This Is How It Ends
It ends with President Trump leaving office before his full term, of course. I don’t know exactly how he’ll leave, or when. But the crucial question isn’t whether Trump’s departure is imminent; the question is whether his departure is inevitable.
So just ask yourself: Do you really believe this man can fulfill his full four-year term of office? Do you really believe Trump can last in the presidency for another 44 months?
And there’s your answer. He’s going to go.

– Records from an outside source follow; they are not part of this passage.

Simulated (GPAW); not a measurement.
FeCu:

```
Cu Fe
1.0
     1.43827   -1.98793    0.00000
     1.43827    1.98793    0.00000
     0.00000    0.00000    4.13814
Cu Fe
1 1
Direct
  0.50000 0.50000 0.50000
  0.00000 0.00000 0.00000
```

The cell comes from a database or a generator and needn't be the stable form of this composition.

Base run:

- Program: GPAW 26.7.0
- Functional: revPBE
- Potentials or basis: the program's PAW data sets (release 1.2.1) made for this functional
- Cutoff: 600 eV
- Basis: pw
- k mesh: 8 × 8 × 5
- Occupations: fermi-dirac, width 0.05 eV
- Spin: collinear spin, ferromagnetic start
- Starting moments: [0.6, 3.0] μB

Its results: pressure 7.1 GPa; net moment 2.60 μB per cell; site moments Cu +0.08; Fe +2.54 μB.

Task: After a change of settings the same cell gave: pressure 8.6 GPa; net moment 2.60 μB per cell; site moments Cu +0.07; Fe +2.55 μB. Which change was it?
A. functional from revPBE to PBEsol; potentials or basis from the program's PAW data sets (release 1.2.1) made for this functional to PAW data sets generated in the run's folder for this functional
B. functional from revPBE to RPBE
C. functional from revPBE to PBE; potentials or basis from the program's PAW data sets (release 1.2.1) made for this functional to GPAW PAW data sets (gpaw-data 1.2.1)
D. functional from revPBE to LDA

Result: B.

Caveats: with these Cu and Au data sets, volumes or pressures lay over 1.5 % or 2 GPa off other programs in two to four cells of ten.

From that inevitable fact, we can derive several more truths—and those truths are where the shambling mess of the Trump Administration, and the ham-fisted hand-wringing of Republicans in Congress, start to touch the world of corporate compliance officers. Your boards, CEOs, operations leaders, and rank-and-file employees are all wondering when the fabled Trump deregulatory agenda will finally arrive.
The truth is this: it will never arrive. The Trump agenda will never arrive because Trump’s agenda is the glorification of Trump; or barring that, the mere preservation of Trump. And that’s all this country and our political leaders are going to discuss, until Trump inevitably goes—because this incompetent boob can’t even glorify and preserve his own behind, much less the collective behind of this great country.
Reform of the Dodd-Frank Act? Senate Majority Leader Mitch McConnell already says that may never happen. A more thoughtful approach to prosecution of corporate misconduct? Deputy attorney general Ron Rosenstein, who normally would play a large role in that effort, already ruined his reputation by going along with Trump’s decision to fire FBI director James Comey. Tax reform? The Trump Administration’s “plan” is a list of inchoate bullet points, none of which have enough natural political constituency to become law.
The only competent executive branch leaders we have so far, whose roles directly influence corporate ethics and compliance, are SEC chairman Jay Clayton and Labor Secretary Alexander Acosta. Whether they can actually push through an agenda—which might be conservative; and will have critics; but won’t be anything we didn’t see in the Bush Administration—remains to be seen.
Pulling the Levers of Power
I raised this point last winter: that the Republicans have far less power than one would assume. Their power is a mile wide, but only an inch deep; to get anything done, everyone must agree on what to do. That’s why Republicare failed in the House the first time, and barely passed the second time—and why it won’t pass in the Senate at all. It’s not that Republicans have no healthcare reform plan, although they don’t; they have an abundance of half-plans, that nobody can cobble together into one plan.
That fractured dynamic will play out again and again, on tax reform and trade policy, and eventually on calls for Trump to leave office.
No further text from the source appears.